We've done our best to make the terminology jargon free, but if it still doesn't make sense give us a call on 0345 4594490 and we will be happy to explain it further.

Loan to Value or LTV

Loan to value is the percentage of the property valuation that you will be borrowing.

For example if the valuation of the property is £100,000 and you are borrowing £80,000 you have an LTV of 80%.

It's Important to remember that LTV is not always based on your agreed price for the property.

If you agree a price of £120,000 but the Lenders Valuation is for £100,000 there would be a shortfall in your deposit and your LTV will be based on the lenders valuation.

LTV Affects your rate - The bigger the deposit the less the risk for the lenders and the lower the rate in general.

Lenders usually have LTV's available in steps such as 90% 85% & 75% with progressively lower rates for the same product.

The legal work or conveyancing

This is the term given to the legal work involved in a house purchase such as establishing title (ownership of a property) and the exchanging of contracts between the purchaser and vendor.

Income status & self certification

  • Full Status

    Proof of income provided.

    This will usually be in the form of 3 months payslip's or accounts, bank statements and P60's or tax returns.

  • Self Certification

    No proof or limited proof of income required.

    Designed for those who may find difficulty proving income for example owners of a seasonal business or someone whose income is made up mainly of commission or bonuses.

    Lenders generally withhold the right to request bank statements or tax returns if necessary.

    Self certiciation is almost entirely a thing of the past now and is usually not available.

Repayment Methods & interest only

  • Capital & Interest

    Where the Mortgage Interest and the Mortgage Balance are paid by instalment.

    The sum borrowed is guaranteed to be repaid by the end of the loan subject to any arrears.

  • Interest Only

    You only pay the interest that is owed on the amount borrowed.

    At the end of the loan the total amount borrowed will still be outstanding and it is your responsibility to arrange a "repayment vehicle" usually an investment product to repay the balance.

Main Mortgage Types

The main difference between most types of mortgage products is the way interest is added to the loan.

If it is fixed your payments will remain the same regardless of changes in the bank base rate or other rate changes.

Variable rate products will move in line with different things as described below but when the rate changes your monthly payment will also change.

It's worth mentioning that many standard products have disappeared from the market, some due to the poor credit conditions and other's due to the exceptionally low bank base rate.

  • Fixed Rate

    The interest rate is set for the initial period of the loan i.e. 1, 2, 3 or 5 years then reverts to the lenders standard variable rate. Early repayment charges will often apply.

  • Tracker

    This will follow the Bank Base Rate usually with a percentage added or deducted. Early repayment charges will often apply.

  • Capped

    Follows the bank base rate like a tracker mortgage but has an upper limit to the rate. Early repayment charges will often apply.
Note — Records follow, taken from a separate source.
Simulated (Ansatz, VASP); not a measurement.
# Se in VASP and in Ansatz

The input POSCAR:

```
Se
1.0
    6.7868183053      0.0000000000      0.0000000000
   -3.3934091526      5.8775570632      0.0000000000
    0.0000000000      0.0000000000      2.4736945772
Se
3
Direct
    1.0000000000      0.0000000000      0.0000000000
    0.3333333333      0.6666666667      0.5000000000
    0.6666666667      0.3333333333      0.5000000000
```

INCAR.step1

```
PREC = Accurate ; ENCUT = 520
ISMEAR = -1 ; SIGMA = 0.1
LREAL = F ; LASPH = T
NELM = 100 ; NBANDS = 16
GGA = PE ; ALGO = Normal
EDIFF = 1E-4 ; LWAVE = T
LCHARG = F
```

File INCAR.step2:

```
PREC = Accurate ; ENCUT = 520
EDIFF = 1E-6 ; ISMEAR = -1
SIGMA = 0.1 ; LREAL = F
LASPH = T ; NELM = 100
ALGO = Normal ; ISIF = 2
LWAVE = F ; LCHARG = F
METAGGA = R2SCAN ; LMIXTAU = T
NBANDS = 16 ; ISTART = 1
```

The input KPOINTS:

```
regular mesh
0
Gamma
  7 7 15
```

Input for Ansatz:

    There are very few capped rates available currently

  • LIBOR Linked

    Follows the London interbank offered rate (the rate banks lend to each other at) with a percentage added or deducted.

    Early repayment charges will often apply. There are very few Libor Linked rates available currently

  • Standard Variable

    Follow the banks SVR but are not guaranteed to change when bank base rate or LIBOR rate changes. Often available without early repayment charges.

  • Discount rate

    Follow's the bank's SVR minus a certain percentage.

  • Flexible Mortgages

    These products may offer features such as additional borrowing facility, over and under payments, payment holidays and current accounts.

    They vary from lender to lender but should usually have a daily interest calculation.

  • Offset

    With an offset mortgage you hold a savings account with the lender and pay no interest on the part of the mortgage that is offset by your savings.

    So if you borrow £100,000 and have £20,000 in savings you will only pay interest on £80,000 of the mortgage which is tax efficient and they may be available with a fixed or variable rate of interest.

  • Low Start

    Low start mortgages either offer a greatly reduced rate in the initial years or switch from an interest only basis to capital and repayment.

Higher Lending Charges

This is a fee that may be charged when your loan to value is above a certain level (for example 75% or 85%) and will usually apply to the sum borrowed above that percentage. They can often be added to the loan.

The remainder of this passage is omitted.